There is a quality to the mitzvah of dwelling in a sukkah that is not found in most other mitzvos, in that the physical objects with which the mitzvah is performed — the s’chach (the sukkah covering) as well as the walls — become holy.1 In other words, not only are the s’chach (and Rabbinically, the walls as well) used for the purpose of a mitzvah, but they themselves become sacred during the festival of Sukkos.

With regard to the mitzvah of the “four kinds,” we find that there is a more striking relationship between the mitzvah and the physical objects with which the mitzvah is performed than is to be found regarding other mitzvos.

The physical objects with which various mitzvos are performed are more suited than other physical objects to becoming receptacles for G‑dliness. Thus, for example, the fact that wool is used for the commandment of tzitzis demonstrates that wool is intrinsically loftier than other physical objects with which mitzvos cannot be performed.2

The physical objects involved in the “four kinds,” however, not only possess this innate capacity to be used for a mitzvah, but also demonstrate this capacity.

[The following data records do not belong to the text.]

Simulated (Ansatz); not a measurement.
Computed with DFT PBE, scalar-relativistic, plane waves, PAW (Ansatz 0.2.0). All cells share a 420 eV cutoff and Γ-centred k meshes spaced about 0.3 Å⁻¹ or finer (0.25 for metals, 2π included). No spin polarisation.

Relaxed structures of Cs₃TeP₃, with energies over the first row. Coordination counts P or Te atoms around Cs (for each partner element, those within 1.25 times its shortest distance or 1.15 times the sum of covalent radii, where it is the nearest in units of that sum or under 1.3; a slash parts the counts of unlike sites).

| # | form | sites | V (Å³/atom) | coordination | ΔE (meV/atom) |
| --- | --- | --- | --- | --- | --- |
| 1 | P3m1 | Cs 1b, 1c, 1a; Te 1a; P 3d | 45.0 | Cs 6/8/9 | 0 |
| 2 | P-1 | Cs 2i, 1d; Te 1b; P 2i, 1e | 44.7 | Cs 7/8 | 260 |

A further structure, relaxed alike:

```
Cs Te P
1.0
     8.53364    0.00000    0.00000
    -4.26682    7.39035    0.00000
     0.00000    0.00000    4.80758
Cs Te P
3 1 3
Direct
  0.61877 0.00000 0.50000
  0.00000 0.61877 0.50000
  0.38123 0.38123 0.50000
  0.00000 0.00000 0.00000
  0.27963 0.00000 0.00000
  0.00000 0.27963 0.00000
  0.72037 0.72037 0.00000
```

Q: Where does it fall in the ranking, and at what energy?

Our Sages explain3 that the esrog, lulav, hadassim and aravos were specifically included in the “four kinds” because they each reflect unity. The branches of the lulav are all attached; the hadas has three leaves growing out of the same stem; aravos grow together in clusters.

And surely this quality applies to the esrog, which is found on the tree for an entire year — thereby uniting the disparate climates of spring, summer, winter and fall.

Most other worldly objects exist as distinct and separate entities unto themselves. The fact, then, that these “four kinds” share a connection to unity — and as such are indicative of Divine unity — points to the fact that within them is to be found a lessening of corporeality — a byproduct of their abnegation to holiness and G‑dliness.

Herein lies both the similarity and the disparity between the mitzvos of sukkah and the “four kinds”: Both mitzvos are alike in that they — more than other mitzvos — reveal the innate capacity of physical objects to be used in the performance of a mitzvah.

The difference, between them, however, lies in the fact that the sanctity inherent within the sukkah is directly related to the performance of the mitzvah, while the relationship of the “four kinds” to its commandment is seen in the inherent nature of these plants, which makes them uniquely suited for the performance of the mitzvah.

There is yet another similarity and difference regarding these two mitzvos: A sukkah envelops the entire person (indeed, many people), thus pointing to a degree of sanctity that transcends differences.

The “four kinds” also reflect unity; not merely by their very nature, as explained above, but also by the fact that all these four kinds join together in order to bring about the actualization of one mitzvah.

But here, too, a difference exists between these two mitzvos: With regard to sukkah there is no disparity even at the outset, while the “four kinds” are indeed separate to begin with until they are united for the sake of the mitzvah.

Thus, the unity of the “four kinds” — bespeaking a unity that is such that even after the elements unite they remain distinct from one another — emphasizes how the world itself, whose very nature is divergence, becomes united with G‑dliness.

The transcendent unity of the sukkah, however, points to a level of G‑dliness where divergence and separation simply do not exist.

Based on Likkutei Sichos, Vol. XIX, pp. 356-359.